While enjoying the look, feel, and touch of cash is part of the Indian ethos, the country is moving towards currency digitization. The Reserve Bank of India plans to launch a digital currency before the end of the current fiscal year in March 2023. That currency still needs a name, but its purpose is to provide almost all of the features that cash now has, albeit in a digital form.
Digital transactions nowadays leave an audit trail and a trace. Every time a debit or credit card is swiped, information about the cardholder’s identity, purchases, and location is revealed. Another distinction between cash and digital transactions is that with cash, settlement occurs at the time of the transaction. It is, in other words, a “delivery-versus-payment” arrangement. Payments are made in today’s digital transactions, however, at the time of settlement, which occurs with a time lag after the transaction. One of the strongest motivators for people to continue using cash is the preference for a delivery-versus-payment situation in which the buyer only parts with the payment once there is the assurance of delivery.

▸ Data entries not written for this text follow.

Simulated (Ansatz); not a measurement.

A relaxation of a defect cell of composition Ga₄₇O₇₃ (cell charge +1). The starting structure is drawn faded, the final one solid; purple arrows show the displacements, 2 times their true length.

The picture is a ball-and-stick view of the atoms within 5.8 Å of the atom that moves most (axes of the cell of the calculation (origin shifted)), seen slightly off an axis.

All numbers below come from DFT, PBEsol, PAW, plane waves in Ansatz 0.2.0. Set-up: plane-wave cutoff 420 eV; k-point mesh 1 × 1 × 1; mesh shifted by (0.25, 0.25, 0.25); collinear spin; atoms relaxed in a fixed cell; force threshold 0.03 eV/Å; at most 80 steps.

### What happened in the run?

Of course, continuing to have physical, paper-based currency in circulation while a digital currency is in use does not fit with most future visions. That is why the Reserve Bank’s upcoming digital currency is both significant and unique.
Private Crypto Is Not Digital Currency
To begin, central bank digital currency (CBDC) will differ from Bitcoin, Ethereum, and other cryptocurrencies, which are not equivalent to sovereign currencies in most countries, including India, because they are not authorized means of payment and lack legal backing. Unlike a private digital currency, a central bank digital currency can be used to offset payment obligations with certainty.
Second, there is no agreement on who owns or how many private digital currencies (assets?) are in circulation. The origins of Bitcoin, Ethereum, Ripple, and other cryptocurrencies are unknown. As a result, there is no guarantee that the value stored in a private digital currency will be paid and will always be a stable value. In contrast, a digital currency issued by a central bank is typically backed by a sovereign nation. Even if something goes wrong — say, in the IT system or some other unforeseeable contingency — the holder of that bank’s currency, whether in physical or digital form, has confidence that the value of that currency will always be available to him/her.
The Reserve Bank of India has not yet defined the term “cryptocurrency,” but I believe it will describe today’s private cryptocurrencies as shares of stock. The definition would also include new crypto products like nonfungible tokens.
India’s Retail Payments
India’s retail payments system has become more sophisticated, dynamic, and extensive in recent years. The broad payment space includes several payment system operators, wallet companies, and providers to operators and card companies. As customers have more options, these businesses have become more profitable.
The Reserve Bank has aided the industry’s growth with its Real Time Gross Settlement system, which ensures funds transfers for large amounts within seconds, and its National Electronic Funds Transfer system, which is used for retail transfers. Then there’s UPI, or the Unified Payments Interface, a real-time payment system that allows interbank peer-to-peer and person-to-merchant transactions. The National Payments Corporation of India created the QR-code-based system, an umbrella organization created by the RBI & the Indian Banks’ Association to operate retail payments and settlement systems.
The Money’s Velocity
Depending on the purpose of the transaction, funds can now be moved digitally in various ways in India. Indeed, one of the most exciting aspects of the digitization of the payment system and the advent of actual digital currency is the faster flow of money that digitization encourages, which is very beneficial to the Indian economy. The velocity of money in the economy, or the rate at which it circulates, is a measure of an economy’s dynamism. The higher the speed, the faster the economy grows.